In Franklin County, home of Ohio State University, Columbus State Community College, Capital University, Ohio Dominican University, and Otterbein College, election protection observers are reporting continuing surveillance by Republicans at Veterans Memorial, the site for early voting. The observers have documented Republican operatives taking photographs and writing down license plate numbers of voters. Election activists expect similar criminal charges as in Greene County to be filed in the state's capital.
Greene County is home to Wright State, Central State, Wilberforce and Cedarville Universities, along with Antioch College, which was recently put out of business by a right-wing putsch on its board of directors.
Llyn McCoy, Greene County's deputy elections director, says names, telephone and Social Security numbers will be blacked out of any records handed over to the Sheriff. According to McCoy, the Sheriff says he has no evidence of voter fraud other than phone calls stating fraud was a possibility. It is widely assumed that the same-day registration/voting option was exercised primarily by students who lean heavily Democratic. In 2004, African-American students from Wright State, Central State and Wilberforce were regularly challenged on their registration credentials and forced to endure waiting in lines to vote for hours. Students at Cedarville, a Christian school, made no such reports. Sheriff Fischer's targeting of historically black college students, the core of Obama-mania, is intended to send a chilling effect through the ranks of these Democratic voters.
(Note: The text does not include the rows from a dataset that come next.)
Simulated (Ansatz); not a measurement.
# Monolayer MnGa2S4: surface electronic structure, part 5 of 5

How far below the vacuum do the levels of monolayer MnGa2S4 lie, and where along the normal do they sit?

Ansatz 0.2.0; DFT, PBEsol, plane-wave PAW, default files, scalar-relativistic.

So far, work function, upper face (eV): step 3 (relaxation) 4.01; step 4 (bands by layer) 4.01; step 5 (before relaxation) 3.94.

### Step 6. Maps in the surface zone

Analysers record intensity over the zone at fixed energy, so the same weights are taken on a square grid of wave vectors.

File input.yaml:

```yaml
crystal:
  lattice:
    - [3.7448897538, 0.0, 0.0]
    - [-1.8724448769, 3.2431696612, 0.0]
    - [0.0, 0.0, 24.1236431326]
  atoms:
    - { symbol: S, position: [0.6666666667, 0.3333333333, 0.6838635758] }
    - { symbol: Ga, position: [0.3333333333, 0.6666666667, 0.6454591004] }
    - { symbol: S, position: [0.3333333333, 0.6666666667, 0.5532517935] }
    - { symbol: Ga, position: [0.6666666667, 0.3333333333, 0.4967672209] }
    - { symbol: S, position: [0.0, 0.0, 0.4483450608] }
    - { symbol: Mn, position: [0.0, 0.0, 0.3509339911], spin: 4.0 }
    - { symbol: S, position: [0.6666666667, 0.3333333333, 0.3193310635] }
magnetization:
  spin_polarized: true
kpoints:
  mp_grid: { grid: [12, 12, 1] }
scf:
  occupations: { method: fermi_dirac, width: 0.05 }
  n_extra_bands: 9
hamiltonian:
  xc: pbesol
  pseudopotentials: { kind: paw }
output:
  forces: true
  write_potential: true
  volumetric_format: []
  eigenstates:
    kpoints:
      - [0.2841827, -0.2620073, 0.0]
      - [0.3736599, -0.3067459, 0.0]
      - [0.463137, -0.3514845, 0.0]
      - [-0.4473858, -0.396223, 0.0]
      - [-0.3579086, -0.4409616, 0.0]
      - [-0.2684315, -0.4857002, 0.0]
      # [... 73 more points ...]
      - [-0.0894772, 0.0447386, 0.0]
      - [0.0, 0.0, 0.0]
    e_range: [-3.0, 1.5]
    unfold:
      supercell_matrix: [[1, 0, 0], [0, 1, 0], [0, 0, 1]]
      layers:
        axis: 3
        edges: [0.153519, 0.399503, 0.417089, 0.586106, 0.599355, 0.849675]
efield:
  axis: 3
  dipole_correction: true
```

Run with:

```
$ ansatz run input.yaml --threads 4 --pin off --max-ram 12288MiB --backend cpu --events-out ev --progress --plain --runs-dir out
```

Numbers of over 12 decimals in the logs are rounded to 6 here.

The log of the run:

2) U.S. District Court Judge George C. Smith, a Reagan appointee, has approved a GOP lawsuit demanding that the state give county boards of elections great leeway in attacking new voter registration forms. The decision, framed under the Help America Vote Act, would allow Republican challengers access to data from the Bureau of Motor Vehicles and the Social Security agency to challenge new voters. The Judge noted that Ohio law permits challenges to absentee ballots, thousands of which have been pouring in to elections boards. If allowed to stand, it could give the GOP the right to shred ballots already cast in the Buckeye State, with the precedent possibly being used to further enable a GOP nationwide disenfranchisement campaign. Smith gave Ohio Secretary of State Jennifer Brunner a week to respond. Brunner has stated she will appeal.
3) Before the ruling, Brunner announced at the close of registration that the number of registered voters in Ohio had jumped by 665,949, from 7,518,189 active voters on January 1, 2008, to 8,184,138 active voters now. About 5.4 million votes were officially counted in Ohio's 2004 presidential election. Then-Secretary of State J. Kenneth Blackwell certified a Bush victory of less than 119,000 votes. A massive GOP disenfranchisement campaign could easily exceed that margin.
4) The New York Times has reported that boards of elections in at least nine crucial states, including Ohio, have violated federal law in conducting purges and have been illegally using Social Security data bases as part of those purges. The Times' Ian Urbina quotes Colorado Secretary of State Mike Coffman as asking the Colorado Attorney-General to review how some 2,500 citizens were removed from the registration lists there. The Times has cited purges in Colorado, Louisiana and Michigan that have apparently been conducted within 90 days of the upcoming November 4 election, violating federal law that allows states to expunge only those who have been convicted of a felony, moved out of state or died.
5) The Times has also reported that boards of elections in Nevada, North Carolina, Michigan, Indiana and Ohio have illegally used federal Social Security databases to flag and possibly eliminate voters whose registration applications were suspected of irregularities. The Times reported some 37,000 Colorado voters removed in the three weeks after July 21; Secretary Coffman said the number was 14,000.
6) Michigan elections director Christopher Thomas said his state had removed about 11,000 voters in August, while the Times estimated the real number to be closer to 33,000. Thomas refused to make the purged files public. Michigan Secretary of State Terri Lynn Land is a long-standing Republican partisan whose political activism traces back to the mid-70s when she worked for Gerald Ford's campaign in high school. Critics charge that she functions in the traditional of Florida's Katherine Harris and Ohio's J. Kenneth Blackwell.
7) North Carolina's BOE director Gary Bartlett dismissed concerns raised by the Social Security Administration about possible mis-used of SS files to purge registrations there in conjunction with drivers licenses. The SSI contends Social Security numbers can only be accessed when there is no drivers license or other form of state ID available.
8) A CBS News report has revealed organized caging attempts by the GOP to eliminate registered voters from the rolls in 19 states. The report marks one of the first initiated by a corporate news organization isolating Republican anti-vote campaigning.